Challenging notions of academic freedom

Professor John Finnis
Professor John Finnis. ‘Finnis defends his position with intellectual argument, which should be challenged by those who find it offensive, not simply dismissed as “absurd”,’ writes Eric Barendt. Photograph: YouTube

Your leader on academic freedom (The theory of natural law must not lead to the practice of discrimination, 15 January) concludes that Oxford University law faculty should reconsider invitations to Professor Finnis to conduct seminars because he expressed “homophobic” views in a lecture – a lecture given as long ago as 1994. Such a reconsideration would have disturbing implications for academic freedom, which at its heart protects the freedom of university scholars to put forward seriously held opinions without fear that exercise of the freedom would jeopardise their position.
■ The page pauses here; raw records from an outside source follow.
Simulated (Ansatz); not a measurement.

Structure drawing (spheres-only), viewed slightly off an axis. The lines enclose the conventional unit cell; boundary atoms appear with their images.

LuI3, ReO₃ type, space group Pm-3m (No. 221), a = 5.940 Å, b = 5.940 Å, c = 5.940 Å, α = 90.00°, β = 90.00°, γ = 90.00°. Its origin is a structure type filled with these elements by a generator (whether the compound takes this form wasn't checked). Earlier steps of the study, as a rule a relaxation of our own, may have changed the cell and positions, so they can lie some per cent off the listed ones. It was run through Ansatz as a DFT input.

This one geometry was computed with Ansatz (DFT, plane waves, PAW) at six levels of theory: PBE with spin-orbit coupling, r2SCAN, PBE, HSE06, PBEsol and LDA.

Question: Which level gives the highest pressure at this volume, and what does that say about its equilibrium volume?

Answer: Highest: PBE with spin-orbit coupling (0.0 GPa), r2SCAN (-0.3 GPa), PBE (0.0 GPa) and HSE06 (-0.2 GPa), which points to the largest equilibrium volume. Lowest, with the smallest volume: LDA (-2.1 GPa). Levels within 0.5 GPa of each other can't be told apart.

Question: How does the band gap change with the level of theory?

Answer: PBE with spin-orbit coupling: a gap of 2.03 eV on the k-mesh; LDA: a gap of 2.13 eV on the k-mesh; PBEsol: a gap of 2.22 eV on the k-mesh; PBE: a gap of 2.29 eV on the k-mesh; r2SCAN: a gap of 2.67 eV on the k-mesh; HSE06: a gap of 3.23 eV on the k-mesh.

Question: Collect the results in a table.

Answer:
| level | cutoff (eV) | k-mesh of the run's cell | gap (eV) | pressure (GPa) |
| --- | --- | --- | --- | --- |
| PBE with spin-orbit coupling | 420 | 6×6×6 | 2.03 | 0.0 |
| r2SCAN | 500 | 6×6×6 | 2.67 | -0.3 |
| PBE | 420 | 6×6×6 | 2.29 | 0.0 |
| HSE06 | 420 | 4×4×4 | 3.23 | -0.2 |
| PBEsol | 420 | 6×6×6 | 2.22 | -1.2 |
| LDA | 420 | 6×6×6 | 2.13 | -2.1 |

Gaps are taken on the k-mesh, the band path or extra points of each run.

John Finnis is an exceptionally distinguished scholar who has revived natural law thinking in recent decades. His views on gay sex are certainly unfashionable and many people, as your leader says, find them “weird”. But Finnis defends his position with intellectual argument, which should be challenged by those who find it offensive, not simply dismissed as “absurd”. Further, it is too simple to characterise his views as “profoundly homophobic”, just as it would be to label strong criticism of religious belief or practice as an expression of religious hatred. Finally, there is, as the leader admits, no suggestion that Finnis has engaged in any discriminatory practice against gays by, for example, refusing to teach them or write references for them. So the implication of your headline is perhaps a little misleading.
Eric Barendt
Emeritus professor of law, UCL

• I was puzzled by your editorial. You started with the standard liberal position, that people must be allowed to express their views even if the rest of us think they are wrong or even morally unacceptable, with which I quite agree. You followed up by pointing out that Professor Finnis has not actually been guilty of “acts of discrimination”. If he had been, of course, that would almost certainly require some action by his employers, but as he hasn’t, why would it? Then you end up by saying the university “should reconsider his invitations to its seminars”, neatly contradicting everything you said up to that point. As I say, puzzling. And also worrying, since the question of to what extent the freedom of speech should protect wrong-headed views is one we need clear answers to. Incidentally, your characterisation of Professor Finnis’s views as “weird” when he is expressing an extreme version of classic Catholic theology is a bit weird in its own right, I think.